Cyber Strategies for the New Digital Revolution (£)

As the analysis reaches deeper behind the recent Paris attacks in 2015, it has become clear that terrorism today is a widening series of global alliances often assisted and connected via cyber social media and electronic propaganda. 

Cyberspace has radically transfigured into a new Digital Revolution, where different types of computers are becoming the new brainchild of our cognitive culture. Just as the mechanisation of agriculture and production took over the mussels and body of our workers so the computer has begun to replace our brains, machinery and infrastructures.

These new electronic networks leave "exhaust" data, which relates to the social activities and commercial transactions of network traders and political and business collaborators, which in turn tells us forensically much about what happened with the data’s use. 

However electronic data has also become increasingly a huge open door to insecurity. In the early years of cyber we traded off these disadvantages against the upside however we have for the last decade reached the cyber borders where we can assume that security constantly applies and requires a sophisticated continual audit process. And these systems require far more senior management understanding and involvement and should not be left just to the technologists. 

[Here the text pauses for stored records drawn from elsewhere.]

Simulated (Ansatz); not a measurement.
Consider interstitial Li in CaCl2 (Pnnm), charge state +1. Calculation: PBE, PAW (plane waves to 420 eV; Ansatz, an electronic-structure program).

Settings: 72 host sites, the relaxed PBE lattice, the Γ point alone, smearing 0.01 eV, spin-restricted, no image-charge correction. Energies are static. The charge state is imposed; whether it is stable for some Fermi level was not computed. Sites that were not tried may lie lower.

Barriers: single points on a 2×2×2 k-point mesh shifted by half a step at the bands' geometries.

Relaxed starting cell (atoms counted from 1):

Until Edward J. Snowden began leaking classified documents, billions of people relied on a more common type of security called Transport Layer Security or Secure Sockets Layer (SSL) technology to protect the transmission of sensitive data like passwords, financial details, intellectual property and personal information. That technology is familiar to many Web users through the “https” and padlock symbol at the beginning of Web addresses that are encrypted. 
But now Snowden’s leaked NSA documents makes it clear that the intelligence agencies are recording high volumes of encrypted Internet traffic and using it for analysis. It has more recently become clearer to Western Intelligence even outside the Five Eyes (US, Canada, UK, Australia and New Zealand) operations that this spying process includes many other countries including Iran, North Korea, South Africa, Russia, China and Saudi Arabia all of whom store and monitor vast amounts of Internet traffic. 
However, if we look at how aspects of Cyber have affected law enforcement and police response to Cyber-Crime the results for many government police forces is not very positive. For instance, it has become clear that in the UK only three out of 43 police forces in England and Wales in 2014 had a comprehensive plan to deal with Cyber Crime and that less than 1% of cyber-crime is investigated.


But let’s get a historic perspective as a similar process to the expansion of the Internet took place a couple of thousand years ago with the human use and understanding of the seas and connected oceans. Most shipping used the oceans and seas for trade and fishing, just as now cyberspace is used for commerce and social networking. However, piracy also became part of the seas criminal activity. 

Also in the 15th and 16th Centuries governments and commercial groups often used piracy as part of their own operations. These hacker pirates were used to steal and attack other government shipping and the privateering government could claim that the attacks were nothing to do with them as these were pirate attacks. 

Currently commercial organisations of all types are now undergoing an erratic series of cyber-attacks. Recently some have become headline news; from breaches of Sony, the International Monetary Fund, JP Morgan Chase and Symantec. And analysis suggests that ninety percent of small and medium businesses in the US and EU do not have adequate Cyber security protection. 

Across the oceans China’s electronic cyber capabilities are very well developed and they are further forward that most in the cyber arena. And China has therefore increased its electronic and cyber effectiveness by collaborating with North Korea and Russia and with Russia it signed a cyber-security agreement in May 2015 in which it agreed with Russia not to cyber-attack each other and it has recently attempted a similar agreement with the US.

Russia has also made use of cyber pirates and privateering methods. They have engaged with cyber hackers and criminal groups to be able to plausibly deny their involvement in the attacks. But Russia has also actively shown some of its cyber-attack ability by the attacks it has made on Georgia, Ukraine, US and of course Estonia. 

As the Internet continues to expand, and electronic infrastructures and systems are given more interconnections the links into the Dark Web will increase becoming more complex and interdependent and so cyber-attacks and electronic terrorism will increase, just as piracy increased and was only eventually begun to be controlled by the Treaty of Paris agreement of 1856, which 55 States ratified, almost a thousand years after the piracy process began.

For terrorists, electronic threats and attacks have distinct advantages over traditional crime and physical war attacks as they can be controlled distantly, secretly, and economically. The attack process does not require large financing of weapons and recruits. The effects and propaganda can be global and intense. The incidents of cyberterrorism are likely to increase.